Thursday, November 15
Gifts: Make Your Own Craft Kit
My mom is notable for her gifted kit creations. She gave me my first sewing kit for Christmas when I was the tender age of 27. The sewing kit was a large box filled with trays of buttons, elastic, velcro, chocolate, needles, thread, scissors, measuring tape, ric rac, and fabric glue. I still have the box and the supplies continue to grow as I add my own sewing notions. A few years later she gave me a wire working kit, which was a tool box filled with wire, beads, and an array of wire tools.
Creating your own crafty kid (or adult) kit can be as simple as buying a skein of pretty yarn, a pair of candy colored needles and a book or as complicated as a complete DIY kit for the kid who really wants to put their own personal style into every project.
I put together this little Make It Your Own Knit Kit for my niece, it includes supplies and instructions for kids to make and paint their own needles and dye their own yarn.
I'm also including one of my favorite how-to books Kids Learn to Knit by Lucinda Guy.
The kit includes 2 (1/4" x 8") dowels, two ball head dowel caps*, scrap of fine grit sandpaper, big scrap of wax paper, pencil sharpener, 2 (1 ounce) hanks of natural wool yarn, 2 packs of Kool Aid, yarn needle (not shown) and a drawstring bag to keep it all together. The paint and wood glue is optional.
*These nifty little dowel caps have 1/4" hole that fits neatly onto 1/4" dowels. The caps can be left in natural wood, but my daughter and I had fun painting a few.

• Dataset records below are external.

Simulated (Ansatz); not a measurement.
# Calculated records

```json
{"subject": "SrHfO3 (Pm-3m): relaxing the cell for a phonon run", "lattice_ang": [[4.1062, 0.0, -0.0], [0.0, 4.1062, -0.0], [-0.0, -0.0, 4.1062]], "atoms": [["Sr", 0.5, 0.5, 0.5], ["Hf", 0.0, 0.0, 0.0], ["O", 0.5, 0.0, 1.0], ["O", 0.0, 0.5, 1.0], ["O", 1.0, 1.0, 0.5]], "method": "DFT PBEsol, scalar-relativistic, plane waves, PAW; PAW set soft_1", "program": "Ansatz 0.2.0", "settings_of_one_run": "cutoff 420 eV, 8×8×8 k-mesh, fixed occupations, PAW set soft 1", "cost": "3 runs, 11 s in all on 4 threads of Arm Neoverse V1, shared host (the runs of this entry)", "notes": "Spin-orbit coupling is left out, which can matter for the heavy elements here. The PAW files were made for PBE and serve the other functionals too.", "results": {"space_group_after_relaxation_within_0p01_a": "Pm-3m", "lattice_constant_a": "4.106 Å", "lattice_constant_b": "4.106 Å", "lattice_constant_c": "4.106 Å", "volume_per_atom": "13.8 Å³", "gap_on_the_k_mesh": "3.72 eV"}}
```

The ends of the needles could also be 1/2" buttons, 1/2" wood plugs, or Fimo clay (that can be rolled and pressed into a disk).
Other crafty kit ideas:
First Sewing Kit: sewing needles, colorful threads, fabric, buttons, ribbon, ric rack, scissors, pins, a pretty sewing basket, and a book of first projects and stitches (Sewing Fun for Kids, by Lynda Milligan or See and Sew, by Tina Davis.
First Embroidery Kit: embroidery hoop,a few colorful skeins of floss, embroidery needles (with elongated eyes), gingham and linen fabrics, a project basket or box, and a book of stitches (like Kids Embroidery, by Kristin Nicholas).